Is your organization prepared to implement the upcoming changes to Revenue Recognition guidelines? How about the new Lease Accounting standards coming in 2018?
Many Finance departments may be heads-down on mid-year reporting, updating forecasts, and planning for the 2nd half of 2017. But it’s also important to be planning for these upcoming changes in accounting standards and guidelines.
Revenue Recognition Changes Coming Soon
The new FASB Revenue Recognition guidelines are coming quickly – effective for public companies for the first interim reporting period for fiscal years beginning after Dec. 15, 2017. Non-public companies have an additional year and will begin adopting after Dec. 15, 2018.
The previous guidance was complex and inconsistent under US GAAP and IFRS rules. The FASB’s new guidance will address inconsistencies and weaknesses in the existing guidelines. This will also improve comparability across companies and industries. The changes are significant. In many cases, they’re expected to allow companies to recognize revenue earlier and, in some cases, may result in deferrals of revenue based on performance obligations.

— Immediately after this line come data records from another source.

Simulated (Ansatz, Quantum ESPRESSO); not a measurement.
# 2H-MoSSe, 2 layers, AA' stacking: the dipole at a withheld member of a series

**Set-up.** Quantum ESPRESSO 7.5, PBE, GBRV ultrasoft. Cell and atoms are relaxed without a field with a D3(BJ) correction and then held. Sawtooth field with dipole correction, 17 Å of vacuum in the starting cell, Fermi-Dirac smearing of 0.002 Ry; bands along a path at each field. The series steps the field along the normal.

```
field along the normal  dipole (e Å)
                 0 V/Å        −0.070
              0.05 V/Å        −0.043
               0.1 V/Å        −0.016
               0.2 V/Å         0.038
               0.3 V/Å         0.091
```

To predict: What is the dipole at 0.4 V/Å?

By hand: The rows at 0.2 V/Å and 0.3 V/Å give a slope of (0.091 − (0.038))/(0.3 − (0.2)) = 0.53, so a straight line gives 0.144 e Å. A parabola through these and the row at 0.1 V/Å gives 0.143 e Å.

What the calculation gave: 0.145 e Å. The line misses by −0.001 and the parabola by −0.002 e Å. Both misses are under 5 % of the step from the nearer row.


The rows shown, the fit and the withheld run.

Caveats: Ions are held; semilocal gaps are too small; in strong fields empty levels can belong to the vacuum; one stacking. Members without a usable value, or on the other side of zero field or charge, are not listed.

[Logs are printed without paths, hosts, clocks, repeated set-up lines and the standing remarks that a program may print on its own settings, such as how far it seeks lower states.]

Per a recent E&Y survey, 70 percent of companies don’t have their revenue recognition programs complete. Meanwhile, 45 percent of companies implementing or upgrading to a new system are having difficulties and are concerned about not having a fully functioning system in place for the deadline.
So it’s time to get moving! A recent Accounting Today article provided an overview of the FASB’s revenue recognition steps, as well as recommended steps for implementing the new Revenue Recognition guidelines.
These changes don’t only impact reporting and disclosures related to Revenue Recognition. They also impact budgeting and planning for future periods. And the experts recommend that companies currently running their budgeting and planning processes on spreadsheets will need to implement purpose-built planning applications that can more easily address the complexities of the new guidelines.
Changes in Lease Accounting Also on the Horizon
While there’s been a lot of buzz in the market about the changes in Revenue Recognition guidelines, the changes in Lease Accounting standards could also significantly impact companies.
The new FASB standards for Lease Accounting will be effective for public companies for fiscal years and the related interim periods beginning after Dec. 15, 2018, with retroactive application to the previous two fiscal years. This means companies should have complete adoption effective Jan. 1, 2019, and retroactive application to 2017 and 2018 for both annual and interim financial statements. For non-public companies, the required adoption date is for fiscal years beginning after Dec. 15, 2019.
Under the new standard, companies will include leased assets and the related obligation on their balance sheets, in addition to having to reclassify items on the income statement and cash flow statements. The new model affects both financing leases (like the current capital lease) and operating leases.
The effort involved in the adoption of the new lease accounting standard could be significant. The identification of all leasing arrangements for large companies will be a major exercise involving both business judgment and heavy-duty data collection. In addition, the new accounting standard may require changes to financial systems and the related control environment.
If your organization has been putting off the task of preparing for these changes, now is the time to study the changes, assess the impact on your organization, and start preparing.